40 Annual
Report 2005 Randgold Resources
Directors’ report
FOR THE YEAR ENDED 31 DECEMBER 2005
1 SHARE OPTION SCHEME
The directors granted options to senior employees in accordance with the
provisions of the Randgold Resources Limited Share Option Scheme (the
“Scheme”). The summary on the facing page is included in this report as required
in accordance with the rules of the Scheme.
2 ELECTION OF DIRECTORS
At the last annual general meeting of the company, Messrs Israel and Liétard
were re-elected as directors. No changes to the board of directors of the
company (the “board”) took place during the year. In accordance with Article
90.1 of the company’s Articles of Association, Dr Paverd and Mr Asher retire by
rotation and as retiring directors are eligible, have offered themselves for re-
election.
3 SPECIAL RESOLUTIONS
The directors have considered, approved and unanimously recommend to the
shareholders the special resolutions in the form attached to the notice of annual
general meeting (the “Notice”), as summarised below and incorporated into this
report by reference (the “Special Resolutions”).

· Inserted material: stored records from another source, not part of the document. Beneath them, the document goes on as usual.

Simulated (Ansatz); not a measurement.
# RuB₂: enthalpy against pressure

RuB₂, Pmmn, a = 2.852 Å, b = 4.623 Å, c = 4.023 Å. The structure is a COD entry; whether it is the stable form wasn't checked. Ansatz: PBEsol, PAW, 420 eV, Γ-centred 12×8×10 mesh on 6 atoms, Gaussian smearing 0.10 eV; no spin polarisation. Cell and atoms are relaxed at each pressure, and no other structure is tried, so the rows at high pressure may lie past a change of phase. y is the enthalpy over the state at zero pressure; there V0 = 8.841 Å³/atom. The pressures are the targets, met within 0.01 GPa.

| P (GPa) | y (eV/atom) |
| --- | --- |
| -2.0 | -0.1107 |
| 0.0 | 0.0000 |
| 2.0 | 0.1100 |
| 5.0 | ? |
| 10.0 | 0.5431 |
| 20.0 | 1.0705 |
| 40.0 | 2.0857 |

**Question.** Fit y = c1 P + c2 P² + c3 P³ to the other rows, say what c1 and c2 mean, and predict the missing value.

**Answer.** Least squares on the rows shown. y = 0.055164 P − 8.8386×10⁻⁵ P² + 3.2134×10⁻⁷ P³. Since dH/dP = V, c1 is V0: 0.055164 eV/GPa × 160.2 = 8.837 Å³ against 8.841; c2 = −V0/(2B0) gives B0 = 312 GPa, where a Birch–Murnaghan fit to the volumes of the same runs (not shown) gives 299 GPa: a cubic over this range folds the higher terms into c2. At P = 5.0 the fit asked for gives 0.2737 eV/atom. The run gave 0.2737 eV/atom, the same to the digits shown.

In the opinion of all the directors, the adoption of these Special Resolutions would
be in the best interests of the company and of the shareholders as a whole.
Accordingly, all the directors who own shares in the company – (being
DM Bristow (728 400 shares), BH Asher (14 614 shares), J-A Cramer (2 148
shares), RI Israel (14 614 shares), AL Paverd (40 014 shares), P Liétard (27 548
shares) and RA Williams (160 000 shares) – have indicated their intention to vote
their shares in favour of the Special Resolution.
(a) Company’s purchase of its own shares
The board recommends to the shareholders that a Special Resolution be passed
at the annual general meeting approving a general authority for the company
to purchase its own shares in accordance with the terms set out in Annexure 3
of the Notice. The authority will be subject to the requirements of the Companies
(Jersey) Law 1991, as amended, the United Kingdom Financial Services Authority,
the United States Securities and Exchange Commission, the London Stock
Exchange and The NASDAQ Stock Market.
The directors intend to use this authority at such time or times, in respect of such
number of shares, at such price and on such terms as they may consider
appropriate from time to time. Accordingly, the method by which the company
intends to acquire its shares, the exact number(s) to be acquired and the price(s)
and date(s) at which the acquisition(s) is(are) to take place are not presently
known.
However, the proposed authority is limited to a maximum of 14.9% of the
company’s issued ordinary share capital as at the date of the Special Resolution.
Additionally, maximum and minimum acquisition pricing mechanisms will apply
to the purchase by the company of its own shares, as set out in the Special
Resolution. The maximum acquisition price will not be more than 5% above the
weighted average of the listed price for the issued ordinary shares of the company
for the five business days preceding the date of acquisition of the shares by the
company. The minimum acquisition price will be par value.
It should be noted that the total number of outstanding options to subscribe for
shares in the company as at 13 March 2006 is 2 163 714. These options together
represent 3.17% of the issued share capital of the company as at 13 March 2006
and would, if the existing and proposed authority for the company to purchase
its own shares were to be used in full, together represent 18.03% of the issued
share capital of the company. There are no outstanding warrants to subscribe
for shares in the company as at 13 March 2006.